Water Closet for June 29, 2018

  A huge white oak, Quercus alba, in Middleton, one-tenth a mile from the Ipswich River, still stands after four centuries.  For over 16 human generations, surrounded by people who liked to cut down this valuable oak species for ships, barrel staves, and house timbers, owners protected it.  Before that the Naumkeags and the Agawams may have used it as a source of food.  Acorn flour especially from white oaks was an important part of their diet.  The Indians and the Colonists are gone.  The venerable giant, long a town symbol, is now owned by Eric Svenson, Sean DiPietro and their families.  Their lot line, 39 and 41 Peabody Street, passes through or close to the tree.  Both Svenson and DiPietro have expressed an interest in protecting their tree to the Middleton Historical Commission.  Last week the commission had tree climber-arborist Keith Stromski from Byfield and his men remove most of its dead branches.  The Middleton Electric Light Department’s Manager Cloutier has agreed to remove two heavy dead limbs over the street near his lines.

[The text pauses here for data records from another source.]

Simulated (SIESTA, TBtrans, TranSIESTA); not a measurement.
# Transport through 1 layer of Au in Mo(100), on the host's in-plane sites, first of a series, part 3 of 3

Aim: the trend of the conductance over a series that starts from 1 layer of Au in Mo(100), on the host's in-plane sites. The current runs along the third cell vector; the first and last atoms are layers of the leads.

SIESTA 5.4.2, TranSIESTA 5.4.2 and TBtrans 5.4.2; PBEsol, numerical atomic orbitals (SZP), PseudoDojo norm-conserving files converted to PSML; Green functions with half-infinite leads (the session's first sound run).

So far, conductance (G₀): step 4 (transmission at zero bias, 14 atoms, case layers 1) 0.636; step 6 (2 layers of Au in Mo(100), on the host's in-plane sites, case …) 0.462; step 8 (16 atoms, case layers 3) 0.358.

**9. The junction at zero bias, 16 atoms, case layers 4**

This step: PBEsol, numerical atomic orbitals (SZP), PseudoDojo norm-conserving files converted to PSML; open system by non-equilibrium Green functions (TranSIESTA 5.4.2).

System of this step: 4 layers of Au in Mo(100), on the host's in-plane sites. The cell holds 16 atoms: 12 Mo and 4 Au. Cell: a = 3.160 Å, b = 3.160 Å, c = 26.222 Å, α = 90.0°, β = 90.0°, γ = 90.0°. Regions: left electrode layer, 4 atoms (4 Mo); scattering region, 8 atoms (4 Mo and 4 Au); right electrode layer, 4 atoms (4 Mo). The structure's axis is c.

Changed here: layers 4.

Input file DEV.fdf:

The Curtis Oak, sometimes called “Warren Evans Oak,” on Peabody Street, Middleton. Photo was taken June 2018 after an arborist and his crew pruned most of the dead limbs from it. – Susan Hathaway photo

     Stromski gave the Historical Commission a slice from the base of a 16-inch diameter branch that went down during one of the March blizzards when so many trees fell or were damaged.  Its surface was sanded smooth to remove the saw marks thus making its annual rings more clearly seen.  The smooth surface was then wetted with a wax ester called jojoba squeezed from the nuts of a desert plant by that name.  Water or linseed oil could have been used.  The narrow rings, less than a millimeter thick, were then more easily counted using a magnifying glass.  In the 8-inch radius of the 20-foot up-the-tree branch 310 (plus or minus 10) years were counted.  About 1708, not long after the Witch Trials, this branch began as a bud on the main trunk.  We are glad the misguided Puritans at the time didn’t use this as their hanging tree.  One of their victims, John Willard, a good farmer, lived just up road.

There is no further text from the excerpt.